The demographers agreed: at some point in 2014, Latinos would pass whites as the largest ethnic group in California.
Determining when exactly that milestone would occur was more of a tricky question. Counting people isn't like counting movie ticket receipts.
The official confirmation had to wait until new population figures were released by the Census Bureau this summer. The new tally, released in late June, shows that as of July 1, 2014, about 14.99 million Latinos live in California, edging out the 14.92 million whites in the state.
The shift shouldn't come as a surprise. State demographers had previously expected the change to occur sometime in 2013, but slow population growth pushed back projections. In January 2014, the state Department of Finance estimated the shift would take place at some point in March.

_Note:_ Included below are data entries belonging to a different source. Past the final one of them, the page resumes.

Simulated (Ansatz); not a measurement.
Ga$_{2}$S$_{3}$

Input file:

Either way, the moment has officially arrived.
"This is sort of the official statistical recognition of something that has been underway for almost an entire generation," said Roberto Suro, director of the Tomás Rivera Policy Institute at USC.
California is now the first large state and the third overall — after Hawaii and New Mexico — without a white plurality, according to state officials.
The country's Latino population is now 55.4 million. California and Los Angeles County have the largest Latino populations of any state or county in the nation, according to the new figures.
The demographic shift has been a long time coming. In 1970, the 2.4 million Latinos in California accounted for 12% of the population, while the 15.5 million whites in the state made up more than three-quarters of residents, according to state figures. By 1990, the Latino population jumped to 7.7 million, or about 25% of the state's population.
The Latino population is relatively young, with a median age of about 29, while the aging white population has a median age of 45. State demographers project Latinos will account for about 49% of Californians by 2060.
"It is going to accelerate," Suro said. "This is really the beginning of a new phase that will play out over another generation."
A young Latino workforce helps the economy by backfilling retiring baby boomers, said John Malson, the chief demographer for the state finance department.
The continued influx and growth of Latinos in the United States is not being fueled exclusively by immigration but by second- and third-generation immigrants who are settling down and starting families, said Marcelo Suárez-Orozco, a professor and dean of education at UCLA's Graduate School of Education and Information Studies.
California is a harbinger of the national rise in Latinos. The nation's Latino population has grown 57% since 2000, when Latinos numbered 35.3 million. Latinos accounted for most of the nation's growth — 56% — from 2000 to 2010, according to the Pew Research Center.
"Where L.A. goes is where the rest of the state goes and where the rest of the country goes," he said. "We announce demographically speaking, the future for the rest of the country."